30:1-16 Vows Made by Women. Unlike the enduring binding force of 
vows or pledges made by men, those made by women are subject to 
nullification by a father or a husband. If the responsible male is silent, 
however, the vow is binding, as is the vow or pledge made by a widowed or 
divorced woman. [Cambridge Annotated SB]  
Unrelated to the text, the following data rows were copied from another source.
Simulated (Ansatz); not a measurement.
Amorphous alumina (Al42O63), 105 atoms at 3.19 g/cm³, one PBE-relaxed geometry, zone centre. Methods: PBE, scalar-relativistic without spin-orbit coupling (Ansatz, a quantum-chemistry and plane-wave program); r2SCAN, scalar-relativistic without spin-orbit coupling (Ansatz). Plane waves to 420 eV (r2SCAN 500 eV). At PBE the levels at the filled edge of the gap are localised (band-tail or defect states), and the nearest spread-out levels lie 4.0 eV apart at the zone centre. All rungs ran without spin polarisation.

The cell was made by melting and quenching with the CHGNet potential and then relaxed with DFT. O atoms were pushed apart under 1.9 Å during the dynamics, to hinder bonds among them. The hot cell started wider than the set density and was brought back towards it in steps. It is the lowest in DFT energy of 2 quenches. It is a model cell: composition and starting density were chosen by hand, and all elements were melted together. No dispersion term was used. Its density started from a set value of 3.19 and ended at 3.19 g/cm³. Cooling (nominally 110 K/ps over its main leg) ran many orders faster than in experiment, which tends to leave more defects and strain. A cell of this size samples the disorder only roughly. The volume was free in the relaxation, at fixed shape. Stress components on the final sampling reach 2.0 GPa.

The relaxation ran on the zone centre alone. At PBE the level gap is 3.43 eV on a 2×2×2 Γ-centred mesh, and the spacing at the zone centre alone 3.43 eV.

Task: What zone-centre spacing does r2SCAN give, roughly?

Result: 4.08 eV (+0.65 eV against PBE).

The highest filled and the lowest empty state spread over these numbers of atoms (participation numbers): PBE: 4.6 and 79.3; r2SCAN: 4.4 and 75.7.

2. A vow. A pledge or promise to give something to God: a 
promise of personal service, as by Jacob at Bethel (Gen. 28:20; 31:13), 
Hannah's consecration of her son (1 Sam. 1:11), Jephthah's pledge 
concerning his daughter (Judges 11:30, 39). 
A bond. An obligation, such as abstinence from wine, food, etc. 
(see 1 Sam. 14:24; Ps. 132:3; Acts 23:21). The Hebrew verb is used 
frequently with the meaning "to bind," "to imprison," "to harness." 
Not break his word. Literally, "not untie his pledged word," in 
the sense of "to loosen," "to set free from obligation," "to make 
lawful," "to profane." To refrain from carrying out one's solemn promises 
to God is an act of base ingratitude and sinful neglect (Deut. 
23:21; Eccl. 5:4; Matt. 5:33). It is better that a man make no vow than 
to promise and not carry it out (Eccl. 5:2-5). [SDA Commentary] 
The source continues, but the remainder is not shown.